Segment Trees: A Complete Interview Guide
What Is a Segment Tree?
A segment tree is a binary tree data structure that stores information about intervals (segments) of an array. It allows you to answer range queries and perform point updates in O(log n) time, compared to the O(n) time required by a naive array scan. The tree is built over an array of n elements, and each node in the segment tree represents a contiguous subarray, storing some aggregate value for that segment — such as sum, minimum, maximum, greatest common divisor, or any associative operation.
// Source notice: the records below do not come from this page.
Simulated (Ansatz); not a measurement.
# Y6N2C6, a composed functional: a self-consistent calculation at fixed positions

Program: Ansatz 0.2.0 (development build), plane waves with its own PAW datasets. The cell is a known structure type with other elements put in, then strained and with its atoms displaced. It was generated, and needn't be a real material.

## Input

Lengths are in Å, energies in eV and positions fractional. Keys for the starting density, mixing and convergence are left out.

The classic segment tree is a full binary tree where leaf nodes correspond to individual array elements, and internal nodes represent the merged result of their two children. The root node covers the entire array from index 0 to n-1.
Visually, for an array [5, 3, 7, 1, 9, 2], the segment tree looks like this:
[0-5]: sum=27
/ \
[0-2]: sum=15 [3-5]: sum=12
/ \ / \
[0-1]: sum=8 [2]: 7 [3-4]: sum=10 [5]: 2
/ \ / \
[0]:5 [1]:3 [3]:1 [4]:9
Why Segment Trees Matter in Interviews
Segment trees appear frequently in coding interviews — especially at top-tier companies — because they test a candidate's understanding of:
- Divide-and-conquer thinking — recursively splitting problems into smaller subproblems
- Tree data structures — representing hierarchical relationships in arrays
- Lazy propagation — deferring work to optimize range updates
- Time complexity analysis — recognizing when
O(log n)solutions are required - Associative operations — understanding which merge functions work with the structure
Common interview problems that leverage segment trees include range sum queries, range minimum queries with updates, counting inversions in ranges, finding the k-th zero in a binary array, and handling complex range updates like "add value to range" or "set range to value."
How to Build a Segment Tree
There are two standard approaches: the array-based (iterative) representation and the pointer-based (recursive) representation. For interviews, the array-based version is more common because it is compact, cache-friendly, and easier to debug under pressure.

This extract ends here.